Manage data streams with Reactor Project

In the previous article I have described the approach that can be used to work with streams when you use Scala.

Let’s suppose that you have faced the task where you already have one or two streams and have to combine them into a completely another stream or connect and enrich initial streams by data from a third stream (in fact quite a common task with trading data for instance).

Of course, you can do it with Scala and Akka easily. However, if you are limited to Java language only (because code should be supported by the others, Java is the only known language, or there are other circumstances) — what should you do in this case?

One of the available options, in this case, is Reactor Project — the base technology behind SpringFlux (the reactive version of Spring Web).

Reactor is fully non-blocking and provides efficient demand management. It directly interacts with Java’s functional API, CompletableFuture, Stream, and Duration.
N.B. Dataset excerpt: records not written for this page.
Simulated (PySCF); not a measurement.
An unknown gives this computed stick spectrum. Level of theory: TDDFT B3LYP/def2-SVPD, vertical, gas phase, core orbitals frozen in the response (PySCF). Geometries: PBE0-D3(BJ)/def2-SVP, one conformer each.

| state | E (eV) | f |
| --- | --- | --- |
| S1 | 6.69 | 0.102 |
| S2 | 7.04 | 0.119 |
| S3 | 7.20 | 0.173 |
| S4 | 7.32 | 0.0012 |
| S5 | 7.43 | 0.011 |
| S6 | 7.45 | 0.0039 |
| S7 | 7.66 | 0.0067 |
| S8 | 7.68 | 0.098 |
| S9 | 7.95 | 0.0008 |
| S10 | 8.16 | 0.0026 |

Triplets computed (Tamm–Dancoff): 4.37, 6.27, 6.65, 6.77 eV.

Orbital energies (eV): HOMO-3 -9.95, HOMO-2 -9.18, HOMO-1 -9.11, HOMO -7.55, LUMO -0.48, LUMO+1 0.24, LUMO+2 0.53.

It looks like usual Java streams — declarative in its nature:

However, it can work with dynamically supplied data and is more sophisticated. It supports operations not available in Java stream such as size-based buffering, time-based buffering, the merging/splitting of streams, throttling, thread management, exception processing, backpressure etc.

Well-suited for a microservices architecture, Reactor offers backpressure-ready network engines for HTTP (including Websockets), TCP, and UDP. Scaling out is an important tool for overcoming latency and slow microservices.

As it is used as the backbone for SpringFlux, you can use almost all features of Spring in your app, expect to get support from Spring community and answers for questions you can face at the beginning.

Cloud native apps and serverless functions have a better chance at effective scale-out with asynchronous architectures. To assist in asynchronous designs, Reactor offers non-blocking and backpressure-ready network runtimes, including local TCP/HTTP/UDP clients and servers, based on the robust Netty framework.

Reactor operators and schedulers can sustain high throughput rates, on the order of 10’s of millions of messages per second.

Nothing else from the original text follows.